The Many Ways That God Can Call

The following article, written by Sr Laura appeared recently in the March-April edition of ‘Living City’ a magazine  produced bi-monthly by Focolare Media.

The paths around our monastery are strewn with leaves and the air is cold. As I meander around the barren branches of trees all I can hear is the silence of the valley, that particular hooded silence of winter.

This is my third winter in St. Mary’s Abbey, Glencairn—the only female Cistercian community in Ireland. In a few months’ time I will (please God) take my first vows and make my temporary profession in monastic life. As I walk through this winter landscape with its muted and dark colours, I feel a sense of deep wonder at the mystery of it all.

My mind wanders and I recall the first time my heart quickened at the thought of giving myself entirely to God, eleven years ago, as a vivacious twenty-one-year-old, spending a gap year from university in the Scuola Gen 2 at Loppiano, in the ancient hills of Tuscany. (Loppiano was the first of the Focolare “small towns” to be set up and Gen 2 School is a school of formation in the spirituality of the Focolare Movement for young women between the ages of eighteen and thirty.)

I still remember the moment. We were on a day trip to Trent—the birthplace of Chiara Lubich and of the Focolare Movement. At that stage I had only been in Gen School a few months and my Italian was still quite poor. I was able, nonetheless, to grasp the essential fragments of information about the life of Chiara that would serve to influence my destiny. We were brought to the important places of her life: the school where she taught as a young maestra, the majestic Dolomite mountains that encased her early years and powerfully formed her sacramental imagination, and we saw the little capella—the Capuchin Minor Seminary—where, on December 7, 1943, Chiara consecrated herself to God.

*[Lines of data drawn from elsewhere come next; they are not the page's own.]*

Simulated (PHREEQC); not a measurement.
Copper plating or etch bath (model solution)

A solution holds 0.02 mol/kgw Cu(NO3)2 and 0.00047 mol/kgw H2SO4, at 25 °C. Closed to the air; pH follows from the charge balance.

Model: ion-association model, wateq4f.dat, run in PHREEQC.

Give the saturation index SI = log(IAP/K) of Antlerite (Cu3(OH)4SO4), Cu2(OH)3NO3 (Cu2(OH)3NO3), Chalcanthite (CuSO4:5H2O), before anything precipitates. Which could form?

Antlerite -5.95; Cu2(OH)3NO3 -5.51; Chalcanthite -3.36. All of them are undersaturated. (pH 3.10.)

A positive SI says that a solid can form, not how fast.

It was this story of Chiara’s hidden consecration to God that reached into the longing of my heart. But it would take me many more years to learn to listen.

Chiara was a twenty-three-year-old philosophy student at the time she felt an intimate invitation from God to give herself completely to him, but the only way to do that, back then, was to become an enclosed nun. This, she knew, was not her way.

She spoke to her spiritual director, Fr. Casimiro Bonetti, about this desire of hers and he evidently saw in Chiara a smouldering spark of the Divine—a gifted and luminous soul—and early in the morning he welcomed her into the capella as she knelt before the altar in the pre-dawn light and consecrated her heart to God. Only Chaira, Fr, Casimiro, and God were there.

It is the small details which make this story so lovely and so human. For instance, years later, when writing about it, Chiara described how the night before her consecration she fell asleep while praying before the little crucifix in her bedroom, and how, after her consecration, while walking home she bought three red carnations to place before this little crucifix. Memorably, she described the overwhelming joy she felt at her “secret marriage” to God. It was as though a bridge collapsed behind her. And even though the externals of her life were the same, she was forever changed.

But what moved me most about this story was the hiddenness of it, its intimacy. I admired Chiara’s courage and faith, but most of all I admired her single-minded desire for God and her awareness of his deep desire for her. She knew that few others would understand her decision. And, as all people who consecrate themselves to God in this focused and exclusive way know, there’s a particular loneliness to it; something deep inside that words are not subtle or refined enough to express. Chiara trusted in the call of God above all else.

I remember that evening on our bus journey back to Loppiano, I hoped no one would sit beside me so I could be present to all the thoughts, impressions, and intuitions passing through me. My heart felt so full, so replete with things I did not yet understand. When the Focolarina who was “capa” of our school sat beside me, in my broken Italian I tried describing to her what I was experiencing. Nearly as strong as the experience itself, was the flicker of recognition I saw in her eyes. She understood.

Now I fast forward eleven years to the present, as I’m on the cusp of making my own consecration to God. I’ll make vows of obedience, conversion of life, and stability.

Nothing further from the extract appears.